If you want to boost your income portfolio this week, then it could be worth checking out the ASX 200 dividend shares listed below that analysts at Citi rate as buys.
Here's why they are feeling bullish on them:
Coles Group Ltd (ASX: COL)
The first ASX 200 dividend share that analysts have named as a buy is supermarket giant Coles.
Citi is bullish on the company due partly to its belief that margin improvements are on the way. It currently has a buy rating and a $17.50 price target on its shares.
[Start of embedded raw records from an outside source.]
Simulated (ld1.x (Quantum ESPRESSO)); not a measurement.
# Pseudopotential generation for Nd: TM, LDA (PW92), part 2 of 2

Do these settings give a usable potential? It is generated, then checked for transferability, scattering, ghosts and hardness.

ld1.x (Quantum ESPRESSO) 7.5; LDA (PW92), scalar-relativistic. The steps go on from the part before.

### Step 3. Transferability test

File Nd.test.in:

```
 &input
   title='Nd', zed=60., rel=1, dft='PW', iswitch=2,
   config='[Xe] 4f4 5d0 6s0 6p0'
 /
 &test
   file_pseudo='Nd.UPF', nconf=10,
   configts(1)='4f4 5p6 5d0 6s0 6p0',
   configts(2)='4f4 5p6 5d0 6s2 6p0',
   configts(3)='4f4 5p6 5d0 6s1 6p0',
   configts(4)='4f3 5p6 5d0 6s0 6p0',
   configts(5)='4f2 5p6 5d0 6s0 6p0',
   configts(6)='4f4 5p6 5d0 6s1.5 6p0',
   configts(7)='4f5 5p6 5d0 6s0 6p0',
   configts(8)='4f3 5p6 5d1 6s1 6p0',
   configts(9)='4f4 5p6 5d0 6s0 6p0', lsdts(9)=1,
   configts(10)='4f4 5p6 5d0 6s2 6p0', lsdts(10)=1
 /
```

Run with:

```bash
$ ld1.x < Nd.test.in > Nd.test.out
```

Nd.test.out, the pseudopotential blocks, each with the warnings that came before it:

In respect to dividends, the broker is forecasting fully franked dividends of 64 cents per share in FY 2024 and 70 cents per share in FY 2025. Based on the current Coles share price of $16.16, this will mean yields of 4% and 4.3%, respectively.
Stockland Corporation Ltd (ASX: SGP)
This residential and land lease developer and retail, logistics and office real estate property manager could be another ASX 200 dividend share to buy according to Citi.
The broker prefers Stockland to rival Mirvac Group (ASX: MGR) due to its "strong medium-term growth outlook and cheap valuation." Citi has a buy rating and a $5 price target its shares.
In addition, its analysts are forecasting some big very attractive dividend yields in the near term. It expects dividends per share of 27 cents in FY 2024 and FY 2025. Based on the current Stockland share price of $4.43, this will mean yields of 6.1% in both years.
Transurban Group (ASX: TCL)
A third ASX 200 dividend share that Citi rates as a buy is Transurban. It manages and develops urban toll road networks in Australia and North America.
Citi likes the company due to its inflation-linked price increases and its defensive qualities. It is expecting this to drive a "strong EBITDA growth outlook (c.12% CAGR between Fy24-FY26)." Its analysts have a buy rating and a $15.90 price target on its shares.
As for income, Citi is expecting dividends per share of 63 cents in FY 2024 and 65 cents in FY 2025. Based on the current Transurban share price of $13.78, this will mean yields of 4.6% and 4.7%, respectively.